Todt got a lot of it in Oklahoma, amassing a large 611 at-bats with the Tulsa Oilers, and batted .306, hitting 28 home runs for the last-place club. Still deemed to need more seasoning, he was farmed out in 1922 to the Columbus Senators in the Double-A American Association, another last-place team, where he hit .273 in 267 at-bats, his season cut short by a shoulder injury.

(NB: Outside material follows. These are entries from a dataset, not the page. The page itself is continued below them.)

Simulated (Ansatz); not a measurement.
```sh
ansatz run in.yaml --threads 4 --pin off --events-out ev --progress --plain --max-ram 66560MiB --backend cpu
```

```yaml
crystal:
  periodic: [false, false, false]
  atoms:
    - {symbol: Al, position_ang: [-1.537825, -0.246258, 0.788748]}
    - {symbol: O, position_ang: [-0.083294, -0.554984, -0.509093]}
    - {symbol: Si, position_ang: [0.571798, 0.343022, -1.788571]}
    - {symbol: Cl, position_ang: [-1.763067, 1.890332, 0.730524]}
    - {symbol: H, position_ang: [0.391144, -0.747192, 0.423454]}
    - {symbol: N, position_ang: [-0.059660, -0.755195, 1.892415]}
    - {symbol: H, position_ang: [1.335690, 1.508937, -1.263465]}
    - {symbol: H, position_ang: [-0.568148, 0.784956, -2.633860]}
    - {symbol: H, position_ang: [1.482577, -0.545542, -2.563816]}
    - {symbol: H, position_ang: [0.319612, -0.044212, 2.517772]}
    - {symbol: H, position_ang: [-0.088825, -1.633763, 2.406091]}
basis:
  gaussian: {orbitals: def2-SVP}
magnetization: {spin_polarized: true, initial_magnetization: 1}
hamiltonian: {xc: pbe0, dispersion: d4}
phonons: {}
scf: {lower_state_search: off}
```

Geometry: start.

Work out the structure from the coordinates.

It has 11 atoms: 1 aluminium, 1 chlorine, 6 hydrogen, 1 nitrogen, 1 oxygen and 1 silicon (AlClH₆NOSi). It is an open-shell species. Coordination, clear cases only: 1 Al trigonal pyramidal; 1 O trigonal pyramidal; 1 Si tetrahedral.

The Browns’ option on Todt ran out by 1923 and he was sold to the San Antonio Bears of the Texas League, where manager Bob Coleman made a first baseman out of him. He played in 125 games and hit .333. He was deemed ready for the big leagues. After three years managing the Browns, Lee Fohl had taken the reins of the Boston Red Sox and Boston bought his contract and that of four other Bears on September 10. The Red Sox themselves were perennial last-place teams in these years. Taking first place in his heart was a young lady named Phyllis and the two married in 1923. They later had one child, Charles.
The Red Sox held spring training that year in San Antonio, so in one sense Phil just kept on. He made the team in a backup role and didn’t start his first game until June 12. He’d pinch-hit and filled in, his first big-league hit coming in his sixth game, a two-run single hitting for pitcher Oscar Fuhr. He backed up first baseman Joe Harris. Harris had a tonsillectomy in mid-June, giving Todt more of a chance to play than might otherwise have been the case. On June 22, he hit a single, a double, and his first major-league home run, scoring three of the runs in Boston’s 6-2 win over the Yankees. Phil appeared in 52 games, hitting the aforementioned .262 that seems to have piqued the interest of the Yankees.
Over the wintertime, Fohl said he planned to start Todt at first base, despite Harris hitting .301 in 1924. At the end of April 1925, Harris was traded to Washington and the job was Todt’s to keep. He filled the Red Sox first-base slot for the next six seasons. In 1925 he played in 141 games, increased his batting average to .278, and hit 11 home runs, driving in a career-high 75 runs. He led the Red Sox in both of the latter two categories. Some of the hits were real drives; his May 6 home run was the first one hit over the heightened right-field wall in Washington.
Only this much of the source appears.